Stalking apps must be banned, U.S. lawmaker argues



A woman speaks on her iPhone as she walks on a busy street in downtown Shanghai in 2013. Apps that can be installed in stealth mode on iPhones and other smartphones are being used by stalkers to track the movements and communications of their victims, lawmakers in Washington, D.C., recently heard. One U.S. senator is trying to ban the apps. Aly Song/Reuters

A woman speaks on her iPhone as she walks on a busy street in downtown Shanghai in 2013. Apps that can be installed in stealth mode on iPhones and other smartphones are being used by stalkers to track the movements and communications of their victims, lawmakers in Washington, D.C., recently heard. One U.S. senator is trying to ban the apps. Aly Song/Reuters

For many smartphone users their built-in GPS has been a saviour, helping with directions or perhaps identifying the closest Starbucks when in need of a caffeine fix. Apps that use geolocation services have many benefits, but as lawmakers on Capitol Hill in Washington recently heard, there is also a dark side.

Spying apps, also known as stalking apps, are of great concern to victims of domestic abuse and some law enforcement, consumer and privacy advocates are backing their calls to ban them or at least impose restrictions.

The spying functions these apps provide are extensive: they can pinpoint someone’s physical location, follow travel routes, read email, text messages and instant chat conversations, check the phone’s internet browser history, and even listen to and record phone conversations. 

The device’s microphone can be remotely activated so it’s used as a bugging device. Photos, the address book and calendar appointments can all be viewed. User names and passwords can be lifted making it easy to peek into someone’s Facebook or other online accounts.

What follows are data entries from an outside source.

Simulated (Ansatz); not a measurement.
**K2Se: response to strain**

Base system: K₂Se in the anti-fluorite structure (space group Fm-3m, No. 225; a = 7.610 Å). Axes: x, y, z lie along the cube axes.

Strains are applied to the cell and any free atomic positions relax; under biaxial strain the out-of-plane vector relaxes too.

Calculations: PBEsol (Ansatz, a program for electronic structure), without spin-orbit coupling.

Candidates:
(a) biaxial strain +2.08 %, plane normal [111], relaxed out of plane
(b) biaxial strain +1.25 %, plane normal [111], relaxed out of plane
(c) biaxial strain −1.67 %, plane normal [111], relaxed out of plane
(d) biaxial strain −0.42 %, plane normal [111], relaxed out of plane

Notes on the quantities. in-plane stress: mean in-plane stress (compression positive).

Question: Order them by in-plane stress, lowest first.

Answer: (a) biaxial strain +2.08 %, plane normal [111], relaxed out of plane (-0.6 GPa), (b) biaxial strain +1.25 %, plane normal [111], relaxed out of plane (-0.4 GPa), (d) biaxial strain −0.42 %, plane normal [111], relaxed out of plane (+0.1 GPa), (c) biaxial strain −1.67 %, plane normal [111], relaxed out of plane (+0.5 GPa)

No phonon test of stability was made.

The phone’s activities are logged on the app provider’s website and the tracker, possibly a stalker, can review them at any time when they access their secure account. The apps are stealth – they don’t appear as an installed app so whoever’s phone they are put on have no way of knowing they are there.

The app makers market their products to parents and employers looking to keep tabs on their children and employees, but also to spouses who suspect their other half of cheating.

Apps can operate in stealth mode

“We all use our mobile phones incessantly, and obviously your cheating spouse is using it to facilitate his/her adultery too,” one company says on its website. It advertises that its spying app can help collect incriminating evidence.

“It's particularly effective as most people aren't aware this kind of cellphone software even exists, and since they've no way of knowing their phone communications are being monitored, they tend to be careless about the evidence they leave behind.”

At the same time as touting the covert nature of the apps, the companies write legal disclaimers and warnings that the technology should be used in compliance with state and federal laws and that it may be illegal to use unless the purchaser of the app owns the phone or has consent from the phone’s owner.

In other words, a boss should legally tell an employee that their work-provided phone is being monitored. But if the app is to be used to catch a cheating spouse, or to stalk an ex-partner, for example, it’s more than likely the app was surreptitiously installed without permission.

The warnings are not heeded by those intent on stalking someone, according to members of law enforcement and domestic violence support groups whose members recently testified at a hearing in Washington, D.C.

If they were really being used for legitimate purposes, the apps wouldn’t operate in secret, the critics argue.

Brian Hill, a Minnesota detective who investigates domestic and sexual violence, told the committee that many police departments don’t have the resources or training to thoroughly investigate cyberstalking via mobile phones.

His department is currently investigating a homicide where the victim’s phone had spy software on it. The committee heard other stories, including one about a woman who went to a courthouse to get a restraining order and moments later got a text message from her stalker saying he knew she was there.

Cindy Southworth from the National Network to End Domestic Violence said the spying apps are brazenly marketed to stalkers and that advertising to parents and employers is just a cover. 

One website uses a photo of a man grabbing a woman by the arm in its section explaining how the app can be used to catch a cheating spouse. She has a black eye and bruises on her cheek and forehead.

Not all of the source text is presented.